Transcript of interview with John Burgess, 6iX
TUE 17 JULY 2012
Subject(s): Carbon price; Electricity prices; Asylum seekers
HOST: The Prime Minister of Australia, and I’m delighted to have her on the program this morning, Julia Gillard. Good morning Prime Minister.
PM: Good morning John.
HOST: How are you today?
PM: I’m really well.
HOST: And welcome to Perth.
PM: Thank you very much. It’s good to be here.
HOST: Now the forum last night, how do you reckon it went?
PM: I really enjoyed it. It was an opportunity to talk to more than 200 people from Perth about carbon pricing and a whole lot of other issues as well. People were free to raise whatever was on their mind. And I think what it showed is that we can change views about carbon pricing.
There’s been a lot of false claims out there, a lot of things that have scared people. And the Opposition’s been claiming things like, Whyalla’s going to be wiped off the map. So it’s good to be able to talk it through with people and present all of the facts of carbon pricing.
HOST: Yes, I asked people this morning to give me a call and give me a question that I should ask you, and you wouldn’t have to be a Rhodes Scholar to realise that the most topics that people want is boat people and of course the carbon tax and the mining tax here in WA.
But one fella called and said he’s a low income earner, he’s a self-employed tradie. And he said that the Government’s been telling him that lots of the costs will be offset when the carbon tax comes in but he said it doesn’t seem to be helping them, Prime Minister.
PM: Well it’s hard without knowing exactly what business he’s in. But if he’s a self-employed tradie, so going around from house to house, fixing things for people for example, he’s really going to be pretty unaffected in his business by carbon pricing.
We’ve got to remember that the carbon price is paid by the big businesses that generate a lot of carbon pollution – less than 500 of them in Australia.
Now they will pass some of the costs that they’re now paying for carbon pollution through, and that means that we’ll see things like an increase in electricity prices in WA of 9 percent.
But that’s why we’ve provided people with tax cuts and pension increases and family payment increases, and literally around the country millions of people will come out better off.
HOST: The last time we spoke, which was in your office, and I had a camera crew in tow you may remember, talking about the pensioners and how they were surviving on the pension each week. We were hoping to follow up that story, which I haven’t been able to do Prime Minister, I’m disappointed.
But everybody seems to be now concerned with electricity prices. I know you’ve brought that up here, not only in Western Australia but across the country. These are the people who keep telling me that they can’t turn their heater on at night, they’re turning their lights off and going to bed, they can’t turn their television on because the electricity prices keep going up and up and up.
In other countries, and I’ve brought this up with the Leader of the Opposition last week as well, in other countries they seem to look after people with a pro rata charge. High income earners pay more than low income earners. Couldn’t the Government do something about that here?

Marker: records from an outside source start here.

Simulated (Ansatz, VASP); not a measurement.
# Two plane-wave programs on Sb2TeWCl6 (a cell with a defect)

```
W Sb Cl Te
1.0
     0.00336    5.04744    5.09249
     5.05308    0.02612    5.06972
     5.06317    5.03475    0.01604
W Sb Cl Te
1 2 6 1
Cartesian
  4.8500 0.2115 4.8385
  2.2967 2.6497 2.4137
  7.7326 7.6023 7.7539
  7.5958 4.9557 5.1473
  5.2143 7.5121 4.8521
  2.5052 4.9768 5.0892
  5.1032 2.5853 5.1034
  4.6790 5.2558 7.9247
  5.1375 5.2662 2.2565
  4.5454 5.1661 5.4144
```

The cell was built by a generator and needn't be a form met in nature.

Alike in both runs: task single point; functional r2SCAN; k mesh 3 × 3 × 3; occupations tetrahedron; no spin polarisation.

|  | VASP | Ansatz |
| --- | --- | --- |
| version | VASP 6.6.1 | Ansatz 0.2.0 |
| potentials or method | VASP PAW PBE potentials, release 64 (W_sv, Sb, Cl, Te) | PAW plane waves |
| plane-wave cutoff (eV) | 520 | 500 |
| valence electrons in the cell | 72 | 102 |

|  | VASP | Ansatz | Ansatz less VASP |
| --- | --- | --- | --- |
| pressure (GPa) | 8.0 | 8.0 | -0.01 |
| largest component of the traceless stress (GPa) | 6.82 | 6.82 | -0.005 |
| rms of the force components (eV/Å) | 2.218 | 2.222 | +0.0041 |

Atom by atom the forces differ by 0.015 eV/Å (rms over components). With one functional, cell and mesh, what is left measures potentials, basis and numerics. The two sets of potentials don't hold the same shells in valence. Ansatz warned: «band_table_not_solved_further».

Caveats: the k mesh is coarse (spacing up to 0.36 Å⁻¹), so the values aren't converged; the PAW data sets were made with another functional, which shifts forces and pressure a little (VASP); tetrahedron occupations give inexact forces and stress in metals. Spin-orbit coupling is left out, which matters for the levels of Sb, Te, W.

PM: Well this is really a question for Premier Barnett so I’m not surprised you asked the Opposition Leader about it. What’s happened here in WA with electricity prices is people have had to live with a 57 per cent increase as a result of state government actions.
That’s more than $500 per household.
So I’m not surprised, John, that you’re getting calls from people on low and fixed incomes who are telling you that it’s very tough for them with their electricity bills when they’ve seen such huge increases from the state government, with no real assistance.
With carbon pricing, we’ve taken a different approach. Putting a price on carbon is about cutting the amount of carbon pollution we’re putting up in the atmosphere, because we know that that’s causing climate change.
We knew putting a price on carbon would put electricity prices up by 9 per cent, and so we have provided assistance to people. So rather than Premier Barnett’s approach, a more than 50 per cent increase and no real assistance, carbon pricing; a 9 per cent increase and there’s tax cuts and more money for pensioners, more money for people with kids.
HOST: Yes I understand you’ve done some work on that. But the point I was making is, I’m talking to you federally now, not necessarily just in Western Australia, about the fact that in other countries as I said, low income earners only pay a smaller amount than someone that’s earning a lot.
Because we seem to be, not only pensioners affected here, but middle class people as well.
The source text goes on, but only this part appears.